In delivering the Republicans' response to the speech, Senate Majority Leader Bob Dole, R-Kan., the front-runner for the 1996 GOP presidential nomination, called Mr. Clinton the "rear guard of the welfare state" and "the chief obstacle to a balanced budget."
"While the president's words speak of change," Sen. Dole said, "his deeds are a contradiction."
"He has chosen to defend an education establishment run by liberals whose goal is to operate every school in America by remote control from Washington," the GOP leader said.
Mr. Dole vowed that Congress would hold firm on "unfunding wasteful programs and meddlesome departments."
President Clinton named improving educational opportunities as one of seven "challenges" facing the nation, along with strengthening the family, insuring economic security, fighting crime, protecting the environment, maintaining a position of world leadership, and reforming government.
"Every diploma ought to mean something," he said. "I challenge every community, every school, and every state to adopt national standards of excellence, to measure whether schools are meeting those standards, to cut bureaucratic red tape. That's what our Goals 2000 initiative is all about."
Mr. Clinton touted his administration's efforts to promote public-private partnerships in school technology and urged Congress to join his mission to "connect every classroom and every library" nationwide by 2000. A bill that would authorize some $2 billion in federal aid for the effort over five years is expected from the White House in coming weeks. (See related story, this page.)
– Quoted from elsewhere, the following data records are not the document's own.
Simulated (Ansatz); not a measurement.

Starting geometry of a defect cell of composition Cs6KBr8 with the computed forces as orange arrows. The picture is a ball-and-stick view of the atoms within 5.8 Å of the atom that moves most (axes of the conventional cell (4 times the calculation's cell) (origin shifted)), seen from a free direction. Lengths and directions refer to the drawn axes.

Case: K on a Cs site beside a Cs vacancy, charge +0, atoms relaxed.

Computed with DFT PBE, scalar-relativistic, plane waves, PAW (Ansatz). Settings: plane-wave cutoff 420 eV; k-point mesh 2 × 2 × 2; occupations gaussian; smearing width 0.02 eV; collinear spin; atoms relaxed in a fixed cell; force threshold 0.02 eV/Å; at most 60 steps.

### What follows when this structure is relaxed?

Mr. Clinton also proposed funding a $1,000 "merit scholarship" for the top 5 percent of graduates in every high school. Department of Education officials said the money would reach about 128,000 students and cost $128 million. Some higher-education advocates argued that the plan could shrink resources for the truly needy.
"It's hard for me to believe that anybody would not rally around it," Undersecretary of Education Marshall S. Smith said of the scholarship plan. "My sense is that the public believes that kids who work hard deserve rewards."
Republicans said Mr. Clinton was recycling a Bush administration idea, apparently referring to a plan enacted in the 1992 Higher Education Act amendments. It authorized a separate Pell Grant fund under which states would make awards to needy students based on academic merit. Congress has never appropriated money for it.
Mr. Clinton also called for higher Pell Grant awards and expanding the work-study program, and reiterated his proposal for a $10,000 tax break for families' college-tuition payments.
Mr. Clinton also backed some ideas with a conservative tinge. He said schools should be able to require students to wear uniforms, and he encouraged schools to promote character education that teaches "good values and good citizenship."
He also challenged states "to give all parents the right to choose which public school their children will attend and to let teachers form new schools with a charter they can keep only if they do a good job."
The Education Department awarded $6 million last year to help start charter schools in 11 states, and $20 million was requested for fiscal 1996.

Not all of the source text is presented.